Can you sneak a PWM signal into a motor controller?

Maybe a digital potentiomenter?
https://www.instructables.com/id/Digital-Potentiometer-MCP41100-and-Arduino/

I notice the pot includes an on/off switch.

I wouldn't try and insert my own pwm as that would I think be controlled by special chips that may do all sorts of things like soft starts and/or low battery protection.  It may even have an adjustable pulse frequency to reduce motor noise.

I had imagined if I ever got hold of a electric wheelchair I could could allow a computer to work the joystick physically by using servo or stepper motors. Even buttons could be actuated using a solenoid.

In the majority of cases a potentiomiter is used as a simple voltage divider. If this is the case with this driver card and the voltages mach up then using a MCU (e.g., ESP32) that has a DAC could be used to replace the pot. Also a PWM signal fed into an integration circuit might do the trick as well. But any of this is hard to know without the board to do some measurements or a schematic.

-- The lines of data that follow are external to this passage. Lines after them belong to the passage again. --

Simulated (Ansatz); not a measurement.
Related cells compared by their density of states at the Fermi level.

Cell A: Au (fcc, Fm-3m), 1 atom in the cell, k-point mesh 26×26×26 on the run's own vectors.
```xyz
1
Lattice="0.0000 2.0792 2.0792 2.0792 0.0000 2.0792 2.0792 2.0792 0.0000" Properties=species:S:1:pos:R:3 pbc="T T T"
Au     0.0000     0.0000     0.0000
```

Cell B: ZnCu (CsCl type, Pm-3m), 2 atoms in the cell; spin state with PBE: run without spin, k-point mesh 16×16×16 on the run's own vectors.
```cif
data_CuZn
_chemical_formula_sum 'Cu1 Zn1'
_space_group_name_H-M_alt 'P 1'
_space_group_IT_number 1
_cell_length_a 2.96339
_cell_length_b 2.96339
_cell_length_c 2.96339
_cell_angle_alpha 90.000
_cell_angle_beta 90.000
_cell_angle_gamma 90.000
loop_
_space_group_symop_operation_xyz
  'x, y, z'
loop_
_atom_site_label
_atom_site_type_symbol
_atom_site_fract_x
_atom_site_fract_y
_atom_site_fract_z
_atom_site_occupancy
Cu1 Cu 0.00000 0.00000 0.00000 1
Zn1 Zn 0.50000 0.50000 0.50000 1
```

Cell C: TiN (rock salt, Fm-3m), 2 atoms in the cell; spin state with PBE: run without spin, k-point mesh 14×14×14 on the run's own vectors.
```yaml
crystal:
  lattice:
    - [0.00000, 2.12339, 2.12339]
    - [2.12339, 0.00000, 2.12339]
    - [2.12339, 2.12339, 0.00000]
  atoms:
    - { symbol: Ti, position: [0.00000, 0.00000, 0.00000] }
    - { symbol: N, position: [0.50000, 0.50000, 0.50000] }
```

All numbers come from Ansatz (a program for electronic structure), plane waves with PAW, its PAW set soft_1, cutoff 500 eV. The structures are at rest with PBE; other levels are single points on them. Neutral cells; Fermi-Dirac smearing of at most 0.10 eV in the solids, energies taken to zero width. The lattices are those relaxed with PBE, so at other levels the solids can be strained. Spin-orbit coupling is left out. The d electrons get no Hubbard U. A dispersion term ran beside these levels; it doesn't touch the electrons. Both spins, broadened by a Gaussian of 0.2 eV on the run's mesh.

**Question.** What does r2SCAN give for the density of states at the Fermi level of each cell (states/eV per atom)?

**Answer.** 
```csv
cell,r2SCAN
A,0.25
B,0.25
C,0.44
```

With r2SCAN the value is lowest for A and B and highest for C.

Thank you for the replies!  The market seems pretty limited for what I'm looking for.  I may just have to build my own controller or integrate one into the PCBs I'm going to get manufactured.   The goal is to make an easy to install all-in-one device for Power Wheels with an Android app to go with it.  The arduino would read the battery voltage, default the car to 12V  (regardless if it's 24v, 18v, or 12v battery setup), and allow a bluetooth connected phone or tablet to adjust the target voltage for the duty cycle to match.  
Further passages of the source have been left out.